Earlier in the week, I was in a strategy meeting with a primary head teacher, strategic leads from Early Help, SEND, education and housing deliberating over the challenges that a particular school were raising about the increasing pressure of presenting SEND pupils at school. Discussing what constitutes appropriate, safe housing and the impact that domestic abuse, drug abuse and poor mental health has on families and children themselves. Whilst we were considering the local dilemma, I could not help but reflect back to recent Newsnight research, that revealed that up to 1,500 SEND children nationally are without school provision and are waiting up to 2 years to get a school place. This dire situation being compounded by a potential SEND gap in funding of £1.6 billion by 2021.

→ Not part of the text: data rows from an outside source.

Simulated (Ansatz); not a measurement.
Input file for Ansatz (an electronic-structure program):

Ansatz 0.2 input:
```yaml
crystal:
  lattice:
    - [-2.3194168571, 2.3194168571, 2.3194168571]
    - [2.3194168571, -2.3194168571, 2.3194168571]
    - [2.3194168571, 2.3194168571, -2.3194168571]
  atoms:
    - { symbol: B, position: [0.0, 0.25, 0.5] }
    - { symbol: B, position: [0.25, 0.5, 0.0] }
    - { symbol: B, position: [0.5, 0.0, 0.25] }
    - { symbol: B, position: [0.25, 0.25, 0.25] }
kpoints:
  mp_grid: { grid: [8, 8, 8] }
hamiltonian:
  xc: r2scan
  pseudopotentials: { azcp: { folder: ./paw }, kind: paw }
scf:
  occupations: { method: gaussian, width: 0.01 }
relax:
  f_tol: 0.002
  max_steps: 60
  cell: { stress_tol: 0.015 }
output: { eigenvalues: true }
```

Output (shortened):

Another piece of news reported in The Telegraph, stated that children in coastal schools achieve two and a half grades lower at GCSE than those attending school in London, according to new data from the Department for Education. The findings prompted Secretary of State for Education, Damian Hinds to warn that the traditional concern that the North is more disadvantaged than the South is “too simplistic” but went on to attribute the capital’s success to a comparatively high tutoring rate and a higher density of schools, which was a little simplistic for my liking too.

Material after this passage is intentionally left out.